These Happy After-Tenure Years

Some of my friends got -- or seem to be getting -- tenure this year. Yay for all of them! They are thrilled and I am thrilled for them.

This is a happy occasion for most, and the only reason I add "for most" is because I have read essays (including a recent one in The Chronicle of Higher Education) by or about people who feel depressed and/or "trapped" by tenure. Unlike some who left critical comments on the CHE essay, I do not subscribe to the "You should be happy because there are even unhappier people in the world" philosophy. If you don't like many things about your job, you aren't going to like them once your employment position becomes (essentially) permanent, even if others in academia have less job security than you do. I feel sympathy for these depressed-by-tenure people, even if I don't really understand the phenomenon. I hope those depressed by tenure find a way to recover, perhaps by changing something about their career paths or goals (but not necessarily by becoming a depressed administrator).

I am fortunate that getting tenure was a happy, empowering thing for me. Although tenure was of course a necessary goal in my academic career path, my primary job satisfaction has involved the doing of research, teaching, and other professional activities -- developing new research projects, working with students, teaching new courses or improving old ones, and so on. Tenure gave me the chance to keep doing what I loved and also provided new opportunities, so I have never felt "trapped" by tenure.

Also, I have done my best work after getting tenure. I am not one of those genius-people who did her best work by age 30 (or 35). Some of us get tenure based in part on our accomplishments, such as they are at the time of the tenure evaluation, but also largely on a gamble about our potential. (I am going to explore an aspect of this more in a near-future post.) In letters supporting tenure cases, it is common to see phrases like "rising star" or "steep upward trajectory" to describe the tenure candidate, in recognition of the fact that there is only so much that can be done in the tenure-track years, even by those who work 24/7.

Perhaps this mostly applies to fields in which the tenure-track years involve building labs and research groups and other time-intensive activities that are necessary for new and exciting research projects to be launched and for at least some research goals achieved. I bet, however, that it also applies to any field in which more ambitious research can only be undertaken once you have developed a certain network of colleagues and contacts and attained the awesome knowledge that only comes with experience (says middle-aged me).
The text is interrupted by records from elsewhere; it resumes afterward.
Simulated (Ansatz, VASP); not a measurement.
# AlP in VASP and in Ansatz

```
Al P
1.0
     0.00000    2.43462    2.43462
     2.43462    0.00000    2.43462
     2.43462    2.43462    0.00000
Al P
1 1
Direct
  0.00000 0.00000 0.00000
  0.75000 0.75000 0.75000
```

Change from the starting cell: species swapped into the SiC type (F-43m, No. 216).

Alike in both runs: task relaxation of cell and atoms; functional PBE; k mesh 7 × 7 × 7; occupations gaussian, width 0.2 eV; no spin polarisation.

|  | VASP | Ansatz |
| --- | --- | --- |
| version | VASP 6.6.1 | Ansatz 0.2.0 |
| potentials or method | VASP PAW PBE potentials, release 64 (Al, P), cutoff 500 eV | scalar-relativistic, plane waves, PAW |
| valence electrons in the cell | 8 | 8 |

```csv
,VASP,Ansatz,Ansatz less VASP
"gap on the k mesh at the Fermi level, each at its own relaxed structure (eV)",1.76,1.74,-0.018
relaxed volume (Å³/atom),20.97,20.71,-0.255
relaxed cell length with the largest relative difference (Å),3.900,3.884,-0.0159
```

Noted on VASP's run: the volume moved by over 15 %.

People who feel trapped by tenure probably dislike quite a few things about their job (colleagues, students, location etc.) and are likely a bit burned out by exhaustion and stress. For most of us, though, I hope that it is not the case that the best, most productive years are over once tenure is secured. Tenure gives us the security to pursue more risky research ideas, lets us build a larger research group (if that is desirable), and gives us the chance to serve on even more committees (<-- sarcasm).

Tenured readers: Do you feel "trapped" by tenure? Or empowered? Both? Neither? Something else?